Obituary: Philippe Noiret

French character actor, adept at drama, comedy and farce, who earned an international reputation

Philippe Noiret was one of France’s leading actors and in a long and prolific career he made more than 100 films and won numerous international awards. He worked with most of France’s top directors and had a role in Alfred Hitchcock’s espionage drama Topaz (1969). But it was really only in middle age that his avuncular hangdog features became familiar to mainstream British and American audiences and ironically it was with the huge popular success of two Italian films, Cinema Paradiso (1988) and Il Postino (1994).

Noiret was the projectionist in Giuseppe Tornatore’s lyrical and nostalgic celebration of countless boyhoods spent in darkened provincial cinemas. It was also a celebration of the fantasies and inspirations that ultimately lead a young altar boy to leave his little Sicilian town and become a successful film director. The story is told in flashback, after Noiret’s character’s death.

Il Postino was equally powerful, with Noiret as the real-life Chilean exile, communist and poet Pablo Neruda, now living on the island of Capri. Massimo Troisi played the fictional rural postman who delivers his mail, develops a love of poetry and breaks through Neruda’s pomposity and self-importance. The film was all the more poignant because Troisi was dying at the time and did not live to share in its international success.

Cinema Paradiso won the Oscar for Best Foreign Language Film, while Il Postino received nominations in most of the main categories. Curiously, Noiret never got even a nomination for an Oscar, though he won Bafta and European film awards for Cinema Paradiso and collected two Césars (the French equivalent of the Oscars) as Best Actor, winning in 1976 for Le Vieux Fusil (The Old Gun) and in 1990 for La Vie et Rien d’Autre (Life and Nothing But), one of several films he made with the director Bertrand Tavernier.

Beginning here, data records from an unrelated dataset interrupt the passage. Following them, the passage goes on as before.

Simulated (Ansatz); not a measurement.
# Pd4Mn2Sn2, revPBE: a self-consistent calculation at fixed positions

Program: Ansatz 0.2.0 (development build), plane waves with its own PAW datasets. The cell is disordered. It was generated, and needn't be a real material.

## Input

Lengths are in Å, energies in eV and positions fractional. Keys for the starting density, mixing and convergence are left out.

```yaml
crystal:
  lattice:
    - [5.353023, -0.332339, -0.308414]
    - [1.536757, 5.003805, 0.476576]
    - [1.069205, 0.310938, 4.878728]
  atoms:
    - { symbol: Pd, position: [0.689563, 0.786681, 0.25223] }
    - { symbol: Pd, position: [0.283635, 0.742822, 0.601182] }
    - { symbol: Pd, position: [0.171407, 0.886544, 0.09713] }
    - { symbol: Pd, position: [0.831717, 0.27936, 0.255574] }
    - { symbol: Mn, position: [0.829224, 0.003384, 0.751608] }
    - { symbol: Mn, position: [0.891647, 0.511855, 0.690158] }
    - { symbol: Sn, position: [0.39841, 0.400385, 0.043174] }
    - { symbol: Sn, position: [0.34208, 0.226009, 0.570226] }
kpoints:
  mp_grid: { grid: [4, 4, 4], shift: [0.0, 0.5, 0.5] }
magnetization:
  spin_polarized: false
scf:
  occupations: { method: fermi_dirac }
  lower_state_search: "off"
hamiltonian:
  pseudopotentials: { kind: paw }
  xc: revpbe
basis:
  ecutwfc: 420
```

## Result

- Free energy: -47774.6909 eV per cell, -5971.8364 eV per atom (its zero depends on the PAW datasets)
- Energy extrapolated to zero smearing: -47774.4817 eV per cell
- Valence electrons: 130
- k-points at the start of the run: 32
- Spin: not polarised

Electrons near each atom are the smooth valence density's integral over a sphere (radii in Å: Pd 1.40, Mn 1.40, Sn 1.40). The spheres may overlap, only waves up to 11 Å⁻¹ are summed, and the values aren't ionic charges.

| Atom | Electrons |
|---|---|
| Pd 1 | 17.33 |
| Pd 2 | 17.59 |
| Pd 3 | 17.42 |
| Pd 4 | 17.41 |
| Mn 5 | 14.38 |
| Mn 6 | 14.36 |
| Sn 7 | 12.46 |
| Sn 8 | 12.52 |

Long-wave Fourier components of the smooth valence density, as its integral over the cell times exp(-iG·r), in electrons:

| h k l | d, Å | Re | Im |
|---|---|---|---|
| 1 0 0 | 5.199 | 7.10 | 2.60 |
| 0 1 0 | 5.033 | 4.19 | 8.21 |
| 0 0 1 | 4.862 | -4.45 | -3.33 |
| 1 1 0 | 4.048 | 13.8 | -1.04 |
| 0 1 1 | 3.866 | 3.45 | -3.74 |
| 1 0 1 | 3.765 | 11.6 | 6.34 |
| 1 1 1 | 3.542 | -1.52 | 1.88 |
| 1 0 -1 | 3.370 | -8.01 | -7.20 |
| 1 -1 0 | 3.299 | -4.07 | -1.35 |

In A Biographical Dictionary of Film (1994), David Thomson praised Noiret’s versatility and compared him to the great American actor Robert Mitchum. “After decades of professional assignment, very little fuss, and no large claim on grandeur, he emerges as one of the medium’s treasures,” said Thomson.

Born in Lille in 1930, Noiret trained at the Centre Dramatique de l’Ouest, where his mentor was Roger Blin, who directed and starred in the original 1953 production of Waiting for Godot. Noiret spent several years touring with the Théâtre National Populaire and also worked as a nightclub comedian.

Reputedly he made his film debut in 1949 in a tiny, uncredited role in a non-musical version of Gigi while still in his teens, and he continued to make occasional appearances in French films and television throughout the 1950s. His first major international success came with a starring role in Louis Malle’s comedy Zazie dans le Métro in 1960. He played a female impersonator, with Catherine Demongeot as the foul-mouthed, young niece of the title.

He consolidated his position on the international scene when he won a Venice Film Festival award for his performance as the dull husband who inspires his wife to thoughts of murder in Thérèse Desqueyroux (1962). That same year he married the French actress Monique Chaumette, with whom he had appeared on stage and also in a 1959 French television version of Macbeth, in which Noiret was Macduff. They would go on to work on many films together.

Noiret was equally adept at drama, comedy and farce, though he was always a character actor and never a matinee idol like Marcello Mastroianni, his contemporary and co-star in Marco Ferreri’s 1973 film La Grande Bouffe (Blow-Out).

The Tintin creator Hergé reportedly thought Noiret would be the perfect actor to play Captain Haddock if ever there was a live-action version of the comic strip.

As Noiret became better-known he found himself in demand for supporting roles in international productions. The role of a Soviet mole in Hitchcock’s Topaz brought him the award for Best Supporting Actor from the National Board of Review in the US. He appeared with Peter O’Toole in the war films The Night of the Generals (1967) and Murphy’s War (1971) and he was part of a starry international cast that included Oliver Reed, Diana Rigg and Telly Savalas in the historical romp The Assassination Bureau (1969).

His performances could be tragic, comic, poignant or faintly absurd, or some combination of them all. In La Grande Bouffe he played one of four successful but bored men who meet up in a villa with the intention of eating themselves to death. “Ferreri uses shock tactics and excremental schoolboy humour to make a wearisome, excessive movie about excess,” wrote one critic. Nevertheless it was another international hit.

Noiret was one of a handful of French actors who established a significant following in English-language territories while working mainly in French-language films, though he also made numerous Italian-language films. He was a lazy but likeable farmer in Alexandre (1967), a man who discovers his son is a murderer in Bertrand Tavernier’s The Watchmaker of St Paul (1974), an ambitious judge who has the life of a killer in his hands in another Tavernier film The Judge and the Assassin (1976), and a general in The Desert of the Tartars (1976).

As he grew older, his characterisations arguably acquired greater depth and consequently more emotional resonance, typified by his performance in Cinema Paradiso, a performance that heralded the beginning of the most rewarding chapter in his career.

Noiret delivered one of his most celebrated performances as a French major dealing with amnesiac survivors of the First World War in La Vie et Rien d’Autre. He also played the classic hero D’Artagnan as an old man in his film La Fille de d’Artagnan (1994), with Sophie Marceau as the eponymous daughter.

He continued working until recently. After his death, the French Prime Minister, Dominique de Villepin, said: “Through his voice, his allure, his panache, Philippe Noiret knew how to seize and express something within the French soul.”

He is survived by his wife and a daughter.